Add machines heartbeat as a prometheus metric
What would you like to be added?
I think it would be useful for the prometheus exporter to also export a metric concerning the heartbeat of the registered machines. As in, for example,
cs_machines_heartbeat_seconds{instance="example.com"} 46
similarly to how the CLI already displays this info.
/kind enhancement
Why is this needed?
It would help with seeing if the infrastructure is still intact when changes happen. For one example, we have a setup where we have to communicate across firewalls. If changes to this firewall happen by which client instances could not connect back to the LAPI, one would not know these effects except if you go looking for it.

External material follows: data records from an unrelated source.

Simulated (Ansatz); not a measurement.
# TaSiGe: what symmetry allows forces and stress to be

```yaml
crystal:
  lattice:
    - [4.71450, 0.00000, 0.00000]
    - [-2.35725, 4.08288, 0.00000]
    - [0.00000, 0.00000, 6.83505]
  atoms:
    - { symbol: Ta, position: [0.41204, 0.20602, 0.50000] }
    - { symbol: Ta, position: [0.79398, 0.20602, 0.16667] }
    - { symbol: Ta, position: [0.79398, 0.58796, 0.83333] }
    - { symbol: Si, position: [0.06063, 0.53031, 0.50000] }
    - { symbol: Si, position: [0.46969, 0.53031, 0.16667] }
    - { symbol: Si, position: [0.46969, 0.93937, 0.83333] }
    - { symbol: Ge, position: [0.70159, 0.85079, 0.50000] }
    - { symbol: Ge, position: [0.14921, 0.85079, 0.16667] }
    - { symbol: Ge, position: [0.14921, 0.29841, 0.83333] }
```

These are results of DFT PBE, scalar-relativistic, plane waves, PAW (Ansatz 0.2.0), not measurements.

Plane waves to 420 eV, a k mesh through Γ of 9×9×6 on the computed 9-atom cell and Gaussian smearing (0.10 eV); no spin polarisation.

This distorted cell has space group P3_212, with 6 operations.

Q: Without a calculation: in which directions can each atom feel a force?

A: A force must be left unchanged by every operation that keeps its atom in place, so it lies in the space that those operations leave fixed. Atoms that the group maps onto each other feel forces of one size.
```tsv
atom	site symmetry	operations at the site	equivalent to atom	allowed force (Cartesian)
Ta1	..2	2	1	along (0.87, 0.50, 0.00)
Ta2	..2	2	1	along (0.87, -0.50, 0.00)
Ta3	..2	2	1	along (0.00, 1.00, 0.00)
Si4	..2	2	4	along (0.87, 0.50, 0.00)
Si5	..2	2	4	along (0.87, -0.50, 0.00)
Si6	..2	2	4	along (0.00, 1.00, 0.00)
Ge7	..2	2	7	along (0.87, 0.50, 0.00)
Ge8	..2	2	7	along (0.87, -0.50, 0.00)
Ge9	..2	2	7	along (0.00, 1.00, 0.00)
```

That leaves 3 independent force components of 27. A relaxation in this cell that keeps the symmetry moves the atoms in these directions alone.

@LuminatiHD: Thanks for opening an issue, it is currently awaiting triage.
In the meantime, you can:
- Check Crowdsec Documentation to see if your issue can be self resolved.
- You can also join our Discord.
- Check Releases to make sure your agent is on the latest version.
Details
I am a bot created to help the crowdsecurity developers manage community feedback and contributions. You can check out my manifest file to understand my behavior and what I can do. If you want to use this for your project, you can check out the BirthdayResearch/oss-governance-bot repository.
@LuminatiHD: There are no 'kind' label on this issue. You need a 'kind' label to start the triage process.
/kind feature/kind enhancement/kind bug/kind packaging
Details
I am a bot created to help the crowdsecurity developers manage community feedback and contributions. You can check out my manifest file to understand my behavior and what I can do. If you want to use this for your project, you can check out the BirthdayResearch/oss-governance-bot repository.
Hey 👋🏻
Just to ask more questions, each machine has local Prometheus metrics port which can be scraped by Prometheus. If you setup collecting all these instances, wouldnt monitoring already be covered?
However, I do see a point that this does NOT cover if the instance itself cannot connect back to the main instance.
I just wanted to get more information since the feature request was 5 words.
Hey 👋🏻
Just to ask more questions, each machine has local Prometheus metrics port which can be scraped by Prometheus. If you setup collecting all these instances, wouldnt monitoring already be covered?
However, I do see a point that this does NOT cover if the instance itself cannot connect back to the main instance.
I just wanted to get more information since the feature request was 5 words.
No problem. I updated the comment, is this more helpful?
/kind enhancement
Thank you for updating the request with a lot more details.
As stated in your other request enhancement request with the release of v1.6.0 the team has their hands full with other projects.
I have added the "good first issue" tag to indicate pull requests from everyone are welcome to resolve this.
I've just noticed that cs_lapi_machine_requests_total{route="/v1/heartbeat"} already exists. IMO, it's not that nice of a solution, as opposed to a dedicated metric, but I understand if that is enough for closing this issue.